Prune early flowering shrubs.
After the early spring flowering shrubs have finished blooming, it’s time to start pruning them back. The flowers are typically followed by a burst of new growth. I always aim for pruning our azaleas and camellias before they flush out too much, so their efforts are better utilized. When you are pruning, remove no more than one-third of the branches. This allows them to fill out with new growth over the summer without dealing with too much shock from the pruning.
Fertilize citrus and avocado trees in containers.

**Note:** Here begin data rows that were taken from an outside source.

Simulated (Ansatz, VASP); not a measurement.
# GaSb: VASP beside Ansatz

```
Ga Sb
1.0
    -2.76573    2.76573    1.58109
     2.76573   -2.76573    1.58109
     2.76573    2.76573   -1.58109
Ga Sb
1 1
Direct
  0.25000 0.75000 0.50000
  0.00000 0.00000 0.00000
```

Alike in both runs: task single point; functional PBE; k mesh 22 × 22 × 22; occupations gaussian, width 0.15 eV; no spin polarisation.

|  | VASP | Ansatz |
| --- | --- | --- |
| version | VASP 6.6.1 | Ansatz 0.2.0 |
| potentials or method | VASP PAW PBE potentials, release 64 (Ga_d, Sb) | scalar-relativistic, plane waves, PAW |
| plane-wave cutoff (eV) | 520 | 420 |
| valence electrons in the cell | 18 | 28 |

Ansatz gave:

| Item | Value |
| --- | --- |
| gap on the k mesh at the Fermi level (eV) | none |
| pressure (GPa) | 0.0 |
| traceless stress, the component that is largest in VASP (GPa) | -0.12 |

We always get our citrus and avocado trees outside as the temperature heat up. With the increase in light and temperatures, they spring to life and need a healthy dose of nutrients. There are many great organic fertilizers formulated for citrus and avocado. I keep it simple by using an organic dry granular fertilizer like Espoma Citrus Tone as directed. Citrus trees, in particular, are heavy feeders when it comes to nitrogen. If you can’t find a citrus specific fertilizer, use something high in nitrogen like a 3-1-1 blend.
Plant and mulch
Plant your summer veggies.
Plant the last of the spring kale along with cabbage and Brussels sprouts first thing this month. Cucumber, Melons, Peppers, Beans, Summer and Winter Squash all get planted during the early part of the month. Okra seedlings are planted mid-May once the soil has really heated up. Towards the end of May, Sweet potato slips that were started in April are planted in the garden. By the end of this month, our gardens are overflowing with delicious goodness.
Plant your summer seeds:
Direct sow corn, beans, squash, and peas in the garden. May garden chores focus our attention back to the beautiful side of the garden. We sow any summer annuals like aster, celosia, cosmos, marigold, morning glory, and sunflower. Through May, we will also continue sowing carrots, lettuce, beets, and radishes. In these later plantings, select heat resistant varieties. Hot weather will be here in the blink of an eye.
Plant annual herbs and flowers.
With all the excitement going on in the vegetable gardens, the flower gardens see just as much action this month. Annual and perennial flowers can both be planted. If you want to get an herb garden started, May is the perfect time. Rosemary, basil, oregano, dill, and all of the standards can be planted now giving them time to establish and flourish through the summer heat.
Give everyone a boost.
Tomatoes in particular always love a good mulching. Spread a few inches of compost and cover with a few inches of straw. It’s also a good time to spread a layer of compost over your perennial flowers, fruits and vegetables before they become overgrow and difficult to work around.
Divide and multiply
Take cuttings of perennial herbs.
Established lavender, rosemary, sage, and other perennial herbs are loving the warm weather. With the warm weather, comes a flush of new growth. This soft new growth is perfect for taking cuttings to multiply. Avoid cutting lavender once it starts to send out flower buds.
Dig and divide iris when they finish blooming.
Once your iris have finished their showy spring, they focus their efforts on growth. Before the summer heat hits, iris can be dug and gently divided. If the amount of iris flowers have decreased, dividing them up can reinvigorate your plants giving you more blooms next year. Replant the extra rhizomes in other areas or share them with friends.
Apply beneficial nematodes
If you spent all of last year battling one devastating pest after another, it may be time to consider apply beneficial nematodes. Beneficial nematodes are microscopic roundworms that occur naturally in soils. Nematodes are a completely natural method of killing off many garden pests without harming the beneficial insects. The majority of beetles, weevils, borers, fleas, ticks, and ants can be kept under control with regular applications.
Let the harvest begin.
By now if you had planted lettuce, kale, collards, or other greens, they may be overflowing. Pick them like crazy before they bolt (though, those flowers are tasty), when the hot weather rolls in. As long as it’s well established, keep your asparagus well picked to ensure it keeps producing. Seasoned rhubarb should be coming in strong by now. Pick it before it gets too large while the stems are still tender and young. Harvesting our first big salads has to be one of my favorite May garden chores.